Margaret's retreat from the world would leave
her feeling unbearably isolated if she did not have the indirect
human contact that comes through reading. But if it is reading
that makes it possible for her to withdraw into herself as she
does, it is also reading that brings her back out: Thirteen
Tales of Change and Desperation takes her first to Miss
Winter, then to Aurelius, gradually she comes to feel able to
have a more open relationship with her father and as we leave
her she is contemplating changes of an even greater kind.
Is reading dangerous? I don't know. But I know
one thing that is always dangerous, and that is not living. So I
resist the lure of the kitchen/library. For now, at least.
One of the first things Miss Winter tells Margaret
is that all children mythologize their births. Do you have any
interesting stories to share about your own early years?

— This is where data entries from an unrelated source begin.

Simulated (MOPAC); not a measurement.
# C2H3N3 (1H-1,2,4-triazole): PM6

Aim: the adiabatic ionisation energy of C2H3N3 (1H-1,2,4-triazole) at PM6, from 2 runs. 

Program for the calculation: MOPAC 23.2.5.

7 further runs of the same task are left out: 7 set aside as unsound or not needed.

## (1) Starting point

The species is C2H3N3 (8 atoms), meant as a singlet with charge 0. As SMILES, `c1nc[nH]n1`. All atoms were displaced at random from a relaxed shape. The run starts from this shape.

It took a long time for me to be born. It was
summer, it was in the country, and the doctor and the midwife
spent a lot of time in the garden: they were enchanted by the
deer that came up to the fence for scraps. Meanwhile my Mum and
I got on with things as best we could.
Your love of literature, and books in general, is
palpable in the pages of your novel. Tell us a little about your
relationship with books. Did you have a library growing up? Did
you ever work in a bookstore like the one Margaret and her
I could write a whole book about my relationship
with books! I suppose in a way I already have. You know my home
town is called Reading? (It's pronounced Redding). My husband
says if I ever wrote an autobiography I should call it A
Reading Girl, for the play on words.
Looking over my answers to the other questions
here (I am writing this answer last) it seems that my
relationship to books is already indicated, explicitly or
implicitly in many of them. So I hope it will be OK if I just
add a few more fragments here.
- I came to reading early. It disappoints me that I can't
remember learning to read. I wish I knew what it was like
not to be able to do it.
- I was a timid child and very nervous. Like many children
I found the world confusing and complicated, and from a very
early age books appeared to me as a way of making sense of
life. This is still what reading is, at heart, for me. There
is a novel by Georges Perec called La Vie, Mode d'Emploi
(Life, A User's Manual). Not only is it a marvelous
novel, but it seems to me that its title is the invisible
subtitle of every novel there has ever been.
- I have never worked in an antiquarian or second-hand
bookshop, though I did once work in a library for a year,
and in an ordinary bookshop for two weeks. However bookshops
-- of all kinds -- are among my favorite places.
- I was a first-born, so I came into a home where there
was no children's library ready and waiting. All the books I
read came one by one into the house, at birthdays,
Christmases, as treats after visits to the dentist. And
there were never enough! I was always thirsting for more.
Later there was the community library and the school
library. Oddly even this didn't feel like enough. Later when
I was working I could have bought all the books I wanted,
but I didn't have the time to read . . . So always this
feeling of needing MORE. (See question 6 and the addiction
On page 295 you describe Margaret as having a dream
in which "everyone had someone else's face." You also write
repeatedly about people having "stories." Do you believe that we
all have stories? And, on some level, do you think the stories
are all the same, but with different faces?
Does everyone have a story? Yes, yes, a thousand
times yes. But it's not always the one we think we have.
Are the stories all the same? No.
There are all sorts of theories about how many
basic stories there are, ranging from two (quest and siege)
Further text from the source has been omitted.